A very small shell script

A very small shell script

[entries|reading|network|archive]

simont

[ userinfo | dreamwidth userinfo ]

[ archive | journal archive ]

Wed 2009-02-04 10:54

A very small shell script

Link

gerald_duck

Wed 2009-02-04 11:08

Back in 2007 I e-mailed orders@thinkgeek.com, suggesting they should sell the heavy metal t-shirt in hoodie form. I got a reply:

Thank you for your feedback! We always appreciate getting new ideas from our customers. While we don't do custom printing, I have forwarded your suggestion to the appropriate parties. Please let us know if you have any further suggestions.

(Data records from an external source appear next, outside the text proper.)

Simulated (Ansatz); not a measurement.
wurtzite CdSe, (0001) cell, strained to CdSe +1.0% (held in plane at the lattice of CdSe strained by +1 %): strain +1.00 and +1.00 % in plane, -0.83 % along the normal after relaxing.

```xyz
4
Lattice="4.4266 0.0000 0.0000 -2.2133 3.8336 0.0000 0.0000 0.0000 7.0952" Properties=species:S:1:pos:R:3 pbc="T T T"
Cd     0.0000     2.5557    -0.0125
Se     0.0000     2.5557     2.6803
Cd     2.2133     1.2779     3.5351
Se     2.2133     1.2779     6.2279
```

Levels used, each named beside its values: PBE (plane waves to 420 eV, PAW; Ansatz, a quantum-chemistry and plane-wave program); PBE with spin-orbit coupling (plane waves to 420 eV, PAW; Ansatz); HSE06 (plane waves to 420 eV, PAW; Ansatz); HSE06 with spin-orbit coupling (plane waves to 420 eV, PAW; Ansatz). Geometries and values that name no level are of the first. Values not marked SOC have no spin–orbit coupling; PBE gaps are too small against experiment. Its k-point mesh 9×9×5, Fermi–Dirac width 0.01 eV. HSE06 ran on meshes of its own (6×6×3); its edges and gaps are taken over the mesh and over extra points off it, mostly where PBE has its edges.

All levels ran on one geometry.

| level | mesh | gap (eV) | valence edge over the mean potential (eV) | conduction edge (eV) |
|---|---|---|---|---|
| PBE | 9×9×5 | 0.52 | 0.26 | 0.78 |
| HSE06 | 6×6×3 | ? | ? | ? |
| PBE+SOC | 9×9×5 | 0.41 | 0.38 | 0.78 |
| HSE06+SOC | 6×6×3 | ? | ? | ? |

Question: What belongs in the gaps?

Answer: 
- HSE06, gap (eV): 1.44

So the e-mails are read. I don't know if that's a sufficiently encouraging response for you to bother sending them an e-mail, nor whether they'd give you any money if they used an idea submitted in that way.

Link	Reply to this \| Thread

lnr

Wed 2009-02-04 11:24

I bought Mike that t-shirt for Christmas: he complains that several of the metals on there aren't very heavy at all :)

Link	Reply to this \| Parent

simont

Wed 2009-02-04 12:21

I'm guessing the restriction about the USA and Canada is most likely to have something to do with the possibility of paying money, so my guess is that as long as I'm outside North America I can't get them to send me money no matter what I do.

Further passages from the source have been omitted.